NOTES TO FINANCIAL STATEMENTS
The fair values of the Company’s letters of credit and surety bonds are estimated to be the same as the
contract values based on the nature of the fee arrangements with the issuing financial institutions.
Note 25. Commitments and Contingencies
The Company had the following contractual obligations outstanding as of December 31, 2011 (in millions):
Total
Due in Less
Than 1 Year
Due in
1-3 Years
Due in
3-5 Years
Due After
5 Years
Unconditional purchase obligations (a) ............. $174 $66 $93 $15 $—
Other long-term obligations ..................... 1 1
Total contractual obligations .................... $175 $67 $93 $15 $—
(a) Included in these balances are commitments that may be reimbursed or satisfied by the Company’s managed
and franchised properties.
The Company had the following commercial commitments outstanding as of December 31, 2011 (in
millions):
Amount of Commitment Expiration Per Period
Total
Less Than
1 Year 1-3 Years 3-5 Years
After
5 Years
Standby letters of credit ........................... $171 $168 $— $— $3
Variable Interest Entities. The Company has evaluated hotels in which it has a variable interest, which is
generally in the form of investments, loans, guarantees, or equity. The Company determines if it is the primary
beneficiary of the hotel by primarily considering the qualitative factors. Qualitative factors include evaluating if the
Company has the power to control the VIE and has the obligation to absorb the losses and rights to receive the benefits
of the VIE, that could potentially be significant to the VIE. The Company has determined it is not the primary
beneficiary of these VIEs and therefore these entities are not consolidated in the Company’s financial statements. See
Note 9 for the VIEs in which the Company is deemed the primary beneficiary and has consolidated the entities.
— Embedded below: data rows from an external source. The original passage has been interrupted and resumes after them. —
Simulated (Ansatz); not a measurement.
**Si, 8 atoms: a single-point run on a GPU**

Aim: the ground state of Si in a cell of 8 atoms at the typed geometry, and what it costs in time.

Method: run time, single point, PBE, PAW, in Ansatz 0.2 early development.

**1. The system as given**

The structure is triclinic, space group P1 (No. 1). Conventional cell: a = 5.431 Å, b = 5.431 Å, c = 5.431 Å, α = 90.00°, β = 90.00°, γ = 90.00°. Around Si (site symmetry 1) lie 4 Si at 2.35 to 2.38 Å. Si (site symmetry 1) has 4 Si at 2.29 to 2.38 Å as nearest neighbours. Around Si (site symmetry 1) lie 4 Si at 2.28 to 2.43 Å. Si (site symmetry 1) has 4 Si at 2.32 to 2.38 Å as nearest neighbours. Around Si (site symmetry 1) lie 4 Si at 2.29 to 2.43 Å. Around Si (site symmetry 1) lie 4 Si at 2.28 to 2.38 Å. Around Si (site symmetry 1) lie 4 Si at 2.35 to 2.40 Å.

The 18 VIEs associated with the Company’s variable interests represents entities that own hotels for which
the Company has entered into management or franchise agreements with the hotel owners. The Company is paid
a fee primarily based on financial metrics of the hotel. The hotels are financed by the owners, generally in the
form of working capital, equity, and debt.
At December 31, 2011, the Company has approximately $83 million of investments and a loan balance of
$9 million associated with 16 VIEs. As the Company is not obligated to fund future cash contributions under
these agreements, the maximum loss equals the carrying value. In addition, the Company has not contributed
amounts to the VIEs in excess of their contractual obligations.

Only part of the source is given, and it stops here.